Category Archives: Business Day

Business Day: Avarice masquerading as the voice of the poor

http://www.businessday.co.za/articles/Content.aspx?id=157581

Avarice masquerading as the voice of the poor

Steven Friedman

IF ANY evidence were still needed that those involved in our national debate have no idea what goes on in the minds and lives of 70% of the people, last week’s African National Congress Youth League-induced frenzy provided it.

About 5000 people are said to have joined the league’s “economic freedom” march. This is less than half the number of people who last year joined a march in support of a campaign for libraries in schools. It is at most a quarter of those who joined protests organised by the Treatment Action Campaign to demand a comprehensive government response to AIDS. Trade unions regularly organise larger marches.

And yet none of these events attracted the media coverage or commentary that was lavished on the youth league march. And none attracted the same hyped-up rhetoric and breathless sensationalism.

If we consider that marchers were bused in from all over the country and that weeks of planning went into the event, this was not a show of popular support, it was a demonstration of its absence. This was not evidence that the l eague and its president, Julius Malema, had far greater support on the ground than we thought. It was further evidence that their presumed support among the poor and the jobless is largely a myth.

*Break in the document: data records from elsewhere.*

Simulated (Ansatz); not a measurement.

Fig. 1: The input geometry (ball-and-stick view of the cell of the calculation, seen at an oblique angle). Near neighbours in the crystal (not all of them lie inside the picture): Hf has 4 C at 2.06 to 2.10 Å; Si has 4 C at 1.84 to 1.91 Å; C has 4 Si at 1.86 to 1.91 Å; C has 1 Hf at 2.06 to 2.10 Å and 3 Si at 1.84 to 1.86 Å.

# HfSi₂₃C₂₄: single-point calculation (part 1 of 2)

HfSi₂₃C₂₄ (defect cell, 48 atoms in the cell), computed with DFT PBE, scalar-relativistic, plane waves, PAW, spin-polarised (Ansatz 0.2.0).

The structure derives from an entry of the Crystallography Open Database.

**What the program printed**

That neither the media nor much of our public commentary understood this is not surprising. As this column has pointed out before, the poor and weak in this society are talked about — they do not speak. And those who talk about them are far more interested in them as an abstract support for pet theories and political projects than as real human beings. Which is why there is much enthusiasm for talking about the poor but no eagerness to talk to, or listen to, them.

The youth league march was clearly a gathering of the politically connected, not of the excluded. And, for not the first time, our reporting and analysis cannot tell the difference, presumably because it has no idea of who the poor are or what they do.

That is why, at Polokwane, and at Jacob Zuma ’s court appearances, commentators confused the activists who had gathered with the poor. And it is why the league’s leaders and those whose bidding they do find it so easy to pass off their desire for power and wealth as the voice of the disadvantaged.

To point this out is not to deny that poverty in general and youth unemployment in particular are serious threats to the wellbeing of our society. Many young people do feel frustrated and alienated and they do take to the streets to demand that they be taken seriously. But they do not do this at the behest of or in support of Malema or the league. They have been doing it for some years now on the streets of many our townships and shack settlements. But their protests are seen not as important messages that need to be understood, but as inconveniences to be explained away by the catch-all slogan, “service delivery protests”.

While much of this youth rebellion remains unorganised — or organised by ambitious local politicians seeking power — some of the poor and the unemployed do join organisations; social movements whose reach among the poor remains limited but who are more in touch with the poor than the league has ever been.

But these are largely ignored by much of the national debate. It is far more convenient — and exciting — to pretend that ambitious insiders spouting slogans speak for those at the grassroots than to make the effort to find out how the other three-quarters really live.

The frenzy the youth league march provoked is an indictment of our national debate. It shows how little the talk of what is wrong with our society and what needs to be done to fix it are based on a concrete understanding of the lives of most of our citizens, and how prone we are to regard the world of the connected in which we move as the world in which everyone moves.

Nor is this problem restricted to the media and commentators.

It affects much of the academic community too. It is reflected in our tendency to confuse what people at the last cocktail party or conference said in response to the party or talk shop before it as the truth about lived grassroots reality in this society. And in the extent to which we insist that the lives of most of our citizens can be understood through textbooks and theories rather than an attempt to learn and listen.

We cannot understand our society, let alone know how to address its many problems, unless we take life at its grassroots and those who live it far more seriously than we have done.

We cannot do this as long as we confuse the connected with those on whose behalf they claim to speak.

We cannot do it as long as academics, reporters and commentators see the poor not as fellow citizens to be understood but as convenient vehicles for our prejudices.

Business Day: Malema antidote is a greater voice for the poor

http://www.businessday.co.za/articles/Content.aspx?id=151456

Malema antidote is a greater voice for the poor

Steven Friedman

JULIUS Malema’s fate may still be uncertain. What is certain is that, whatever awaits him, most citizens will have no say in it. This is a problem that should worry us all.

It was inevitable that the disciplinary charges against Malema and African National Congress (ANC) Youth League spokesman Floyd Shivambu would prompt claims that the league would mobilise “mass action” against the ANC leadership. And it was equally predictable that this would revive one of the great myths of the Malema saga — that he speaks for masses of angry poor people who may rise up in his defence.

Voices across the spectrum have portrayed Malema as the voice of the grassroots poor, who are said to find his slogans appealing because they seem to offer a way out of poverty. However self-serving his message might be, it is argued, the poor are taken in because their circumstances are desperate and they cannot see through the slogans that seem to offer them much. If this is true, what would be needed is firm leadership that can keep these dangerous democratic pressures at bay — at least until some day when the poor may be less desperate or better informed.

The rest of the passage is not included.